Amid the still-ongoing Red Sea crisis, shipping lines have kept a lookout for other potential trade routes.
How viable is the Northern Sea Route (NSR) as an alternative to the Suez Canal?
Amid the still-ongoing Red Sea crisis, shipping lines have kept a lookout for other potential trade routes. It is a situation that is throwing fresh focus on the Arctic Northern Sea Route (NSR), which offers a pathway from Shanghai to Hamburg taking only half the time of a journey through the Suez Canal.
One of the shortest current sea routes between Europe and Asia, the NSR – also sometimes referred to as the “Polar Silk Road” – takes vessels through Arctic waters, passing the Russian, Scandinavian, Greenland, and Canadian coasts.
So, this is a trade route that would seem to offer many attractions. However, there are also good reasons why European carriers, in particular, are still often reluctant to use it.
A quick history of the Northern Sea Route
The NSR is some 3,500 miles (5,600 kilometres) long, and lies entirely in Arctic waters and within Russia’s exclusive economic zone (EEZ).
This corridor has not only come to shipping lines’ attention due to the disruption in the Red Sea; it has seen used for commercial purposes since 2010, with the numbers of ships passing through it having significantly increased since then.

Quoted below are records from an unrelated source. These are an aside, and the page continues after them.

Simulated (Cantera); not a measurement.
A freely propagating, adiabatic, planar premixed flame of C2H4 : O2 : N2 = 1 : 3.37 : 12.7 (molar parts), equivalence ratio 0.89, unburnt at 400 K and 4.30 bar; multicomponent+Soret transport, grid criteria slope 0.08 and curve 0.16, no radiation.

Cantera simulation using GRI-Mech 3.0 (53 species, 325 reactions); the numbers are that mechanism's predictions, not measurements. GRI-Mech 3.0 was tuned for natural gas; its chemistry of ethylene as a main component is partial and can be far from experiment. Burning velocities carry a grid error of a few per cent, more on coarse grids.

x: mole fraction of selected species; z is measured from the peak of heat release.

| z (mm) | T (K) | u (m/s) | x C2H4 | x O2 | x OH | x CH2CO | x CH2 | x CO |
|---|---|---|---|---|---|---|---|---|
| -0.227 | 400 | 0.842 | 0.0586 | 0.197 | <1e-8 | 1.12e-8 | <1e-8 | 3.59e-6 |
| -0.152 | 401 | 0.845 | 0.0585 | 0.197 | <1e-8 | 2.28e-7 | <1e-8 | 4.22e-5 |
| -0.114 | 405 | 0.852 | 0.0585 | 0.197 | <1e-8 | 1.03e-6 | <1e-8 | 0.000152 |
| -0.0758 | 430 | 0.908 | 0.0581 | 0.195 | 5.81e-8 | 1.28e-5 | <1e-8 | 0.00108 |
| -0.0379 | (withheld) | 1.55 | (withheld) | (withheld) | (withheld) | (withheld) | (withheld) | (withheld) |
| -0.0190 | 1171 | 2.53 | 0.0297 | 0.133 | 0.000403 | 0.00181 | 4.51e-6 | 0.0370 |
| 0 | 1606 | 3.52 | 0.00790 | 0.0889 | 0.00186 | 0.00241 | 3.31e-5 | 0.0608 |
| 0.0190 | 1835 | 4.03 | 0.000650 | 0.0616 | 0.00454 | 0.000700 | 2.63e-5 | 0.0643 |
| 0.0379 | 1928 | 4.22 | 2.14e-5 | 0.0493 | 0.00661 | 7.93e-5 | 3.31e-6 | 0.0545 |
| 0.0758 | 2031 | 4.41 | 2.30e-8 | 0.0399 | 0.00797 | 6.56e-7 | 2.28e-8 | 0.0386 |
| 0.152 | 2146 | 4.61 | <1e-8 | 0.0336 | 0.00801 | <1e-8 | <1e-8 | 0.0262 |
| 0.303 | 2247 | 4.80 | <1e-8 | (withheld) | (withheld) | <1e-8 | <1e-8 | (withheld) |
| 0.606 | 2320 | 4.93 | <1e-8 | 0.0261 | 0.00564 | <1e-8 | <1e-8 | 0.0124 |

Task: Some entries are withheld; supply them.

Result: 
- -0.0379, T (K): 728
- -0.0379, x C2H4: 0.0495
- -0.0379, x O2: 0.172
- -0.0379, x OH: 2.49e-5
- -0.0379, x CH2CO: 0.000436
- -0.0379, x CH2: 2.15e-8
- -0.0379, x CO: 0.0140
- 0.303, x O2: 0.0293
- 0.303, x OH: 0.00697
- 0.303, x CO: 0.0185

While, in 2010, the route saw the transportation of 2.1 million tons of goods, this had heightened to 33.1 million tons a decade later, and reached 36.2 million tons in 2023.
Furthermore, the circumstances around the NSR seem to make it a promising sea route for the years ahead; scientists have said that climate change and melting ice sheets will soon enable the all-year-round use of the passage.
With the use of this route allowing for greatly decreased transport time between the two continents and lower transport costs, it may be a particularly relevant option in the longer term for European businesses looking to supply goods to African countries through European ports.
However, there are still good reasons for doubts surrounding the “Polar Silk Road”
So, why are some container lines from Europe hesitant to more deeply explore the potential use of the NSR? One reason is the inherent challenges involved in Arctic navigation, with vessels travelling through the region requiring ice-strengthened hulls, even if they draw upon icebreaker assistance.
Moreover, some European carriers may be deterred by the political sensitivity around this route, which depends on Russian search-and-rescue (SAR) capability for vessel transits. The Russian Government is expected to plough $7.7 billion of investment into the NSR.
The SAR capabilities that do exist for this passage are located far away, which – despite some development and cooperation along the channel – means that ships and crews getting into trouble will largely have to fend for themselves.
So, such factors as the hostile Arctic weather, ice, a lack of necessary chart information, and insubstantial infrastructure, presently count against the NSR as a potential “mainstream” alternative to Red Sea transit.